I wrote this two days ago but am just now getting internet enough to post...
If you want an overview of what I am doing here, CLICK HERE
If you want to read in detail about my first adventure in 2012, CLICK HERE
If you want to just see my photos from 2012, CLICK HERE
If you want to read about my last adventure in January 2016, CLICK HERE
If you want to see the book I put together (all of the money, including what I put in to produce each book, is going directly back to help the orphanage), CLICK HERE
If you don't want to read or see anything before this, you can start reading and looking now...

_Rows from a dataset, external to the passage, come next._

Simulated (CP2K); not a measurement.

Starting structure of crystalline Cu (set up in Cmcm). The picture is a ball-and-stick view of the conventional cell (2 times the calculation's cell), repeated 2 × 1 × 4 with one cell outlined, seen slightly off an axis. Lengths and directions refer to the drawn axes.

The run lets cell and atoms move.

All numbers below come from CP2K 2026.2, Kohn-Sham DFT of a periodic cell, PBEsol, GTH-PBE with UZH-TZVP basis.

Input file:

I wasn’t going to start a blog, but some people asked me about it. I wasn’t sure I felt like letting everyone into my trip this time, like I did last time. (It is emotionally exhausting, because anyone who read my last blog knows why I came back.) I was hesitant because I know so many things about this place now, I always think there are things I shouldn’t say - because in the end, the good far outweighs the bad, and this place is embedded in my heart. (It is also very different depending where you are. Some places in Accra, you might think you are in the US. Right now I am sitting in a coffee shop in the mall, starting this blog and using the free internet, and if I wanted to, I could forget I’m across the world.) In skipping over the really unpleasant things, it feels to me like I am not giving a genuine account of living in this village in Ghana, and everyone thinks this is a vacation. On the flip side, it makes me feel like a spoiled American to talk about the flies and tiny crawly bugs on the table where I eat, or the goats roaming through the kitchen, or the animal poop that litters the compound; to tell you that toilets are a rarity here and people just squat and go outside when they have to go, and it smells; to complain that I am constantly sweaty, and often walk around with a headache, feeling like I’m not all there, and wondering if I might be getting Malaria (because it has rained a lot lately, and the mosquitoes are everywhere) - because this is what I signed up for. I didn’t come here because it is clean or easy - I have been here enough times to know. I didn’t come here to stay in luxury, and see the things that are America-like. I didn’t come here to relax. I didn’t come here to look nice or to be comfortable. I came here for the realness - because there is a complex simplicity to it that fascinates me - and the overall reason I came back is for these kids. I remember the first time I was here, close to leaving. One of the teenagers asked me if I would come back to see them, and I said of course I would. He told me that all the white ladies say that and then they never see them again. I couldn't imagine just knowing these kids for a period of time, and then forgetting about them. They are too special to be forgotten, and I will make sure they know that.
This post is a disclaimer: Don’t feel bad for me, or for them. No matter what I say in these blog posts, don’t. That is not my intention - it is just to give you an accurate picture of what it is like to be here.
I will also try to mix it with fun stories, because my life in general is weird and sometimes funny and always entertaining - probably moreso from the outside, and especially in situations like being a white girl in Africa (lol). Last time my blog was more organized, but this time I feel like just making it a free-for-all. It will be unorganized and maybe hard to follow, and intermittently uploaded because I will write every night but don’t have internet to upload until the next day at school, and sometimes have more important things to do than sit on the internet - like play barefoot soccer with these kids, or gossip with the kitchen lady, or dodge the adults here who will ask me for money because white person = rich person.